Furthermore, the joint optimization problem has also been explored by various researchers. Valle and Beasley [19] addressed the combined issue of order allocation, rack allocation, and rack ordering by assigning customer orders and mobile racks to pickers and determining the rack sequence within a single picking station. Wang et al. [20] investigated the problem of order picking in a robot movement performance system with multiple picking stations, intending to reduce the number of rack movements. This problem encompasses sub-problems such as order allocation, sorting, rack selection, and scheduling. It considers the specific consideration of inter-station rack selection and the queueing effect at each picking station, proposing a two-stage hybrid heuristic algorithm. Qin et al. [21] created two-stage A* and adaptive large neighborhood search algorithms. They used these algorithms to solve the problem of order allocation and path planning in multiple picking stations. This helps in efficiently scheduling and configuring e-commerce warehousing resources and provides practical decision-making guidance for e-commerce warehousing intelligence. Zhao Jinlong et al. [1] have developed an optimized order-picking model that considers delivery deadlines. They propose improved algorithms and rules to optimize order allocation, sorting decisions, and rack access orders. Despite the research on joint optimization problems, these studies have not considered the workload balance in a multi-picking station system, which does not reflect the warehouse layout.

In summary, the existing literature, both domestic and foreign, has laid a theoretical foundation for this paper. However, our investigation has revealed that there is currently a lack of research in the joint optimization of order allocation and rack selection with workload balancing for multiple picking stations in the “parts-to-picker” picking system. Specifically, previous research has yet to address the challenge of determining order batches for picking stations and the appropriate set of racks while ensuring workload balance and minimizing the distance traveled by the racks. Thus, there is a need for further research on the joint optimization problem of order allocation and rack selection that considers workload balancing while minimizing the rack movement distance in order to improve the efficiency and workflow of the “parts-to-picker” picking system.
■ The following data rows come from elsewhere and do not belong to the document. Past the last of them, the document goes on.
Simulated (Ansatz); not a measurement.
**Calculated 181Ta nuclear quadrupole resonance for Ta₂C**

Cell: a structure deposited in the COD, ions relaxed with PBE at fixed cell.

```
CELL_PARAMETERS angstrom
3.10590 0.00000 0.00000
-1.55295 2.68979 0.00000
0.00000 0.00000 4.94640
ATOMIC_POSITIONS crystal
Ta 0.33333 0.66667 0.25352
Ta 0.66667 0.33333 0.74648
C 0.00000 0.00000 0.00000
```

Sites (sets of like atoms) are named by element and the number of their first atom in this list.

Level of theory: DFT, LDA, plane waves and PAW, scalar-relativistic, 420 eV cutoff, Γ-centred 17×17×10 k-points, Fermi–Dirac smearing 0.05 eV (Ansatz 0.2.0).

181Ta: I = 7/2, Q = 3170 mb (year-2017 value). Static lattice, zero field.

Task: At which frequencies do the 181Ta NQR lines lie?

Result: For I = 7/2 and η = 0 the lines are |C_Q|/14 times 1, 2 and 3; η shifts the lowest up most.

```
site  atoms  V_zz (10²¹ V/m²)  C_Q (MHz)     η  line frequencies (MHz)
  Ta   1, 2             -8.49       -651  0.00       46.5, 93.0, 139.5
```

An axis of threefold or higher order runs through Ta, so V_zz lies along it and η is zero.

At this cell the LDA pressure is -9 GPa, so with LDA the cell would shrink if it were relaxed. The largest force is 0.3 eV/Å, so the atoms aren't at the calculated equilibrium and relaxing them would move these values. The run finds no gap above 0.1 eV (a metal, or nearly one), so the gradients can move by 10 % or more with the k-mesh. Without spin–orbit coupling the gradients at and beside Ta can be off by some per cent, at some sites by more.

3. Problem Description and Formulation

3.1. Problem Description

The order picking process of the “parts-to-picker” system is shown in Figure 2 below. For the customer order set obtained from the e-commerce information system, the system first performs order allocation, including order batching and batch allocation, and establishes a correspondence between orders and picking stations. Workload balancing is essential as we consider multiple picking stations working in parallel in this paper. Given that each order has a different total number of items and thus requires different amounts of work, we evaluate the workload of a picking station based on the total number of items assigned to it. Secondly, appropriate racks are selected to meet the picking requirements of orders, and correspondence between racks and picking stations is established. Since the racks to be picked need to be transported by robots to the corresponding picking stations and then returned to their storage locations after picking, the walking distance of the robot is a critical factor that affects the efficiency of order picking. The robot’s walking path includes three parts: (1) from the current location to the target rack; (2) transporting the rack to the corresponding picking station; and (3) returning the rack to its storage location after picking. Among them, (1) is the distance traveled without a load, while (2) and (3) are the distances traveled with a load. It can be seen that the distance traveled with a load (i.e., the rack moving distance) accounts for the central part of the total distance; therefore, minimizing the rack moving distance is crucial for improving order picking efficiency [10].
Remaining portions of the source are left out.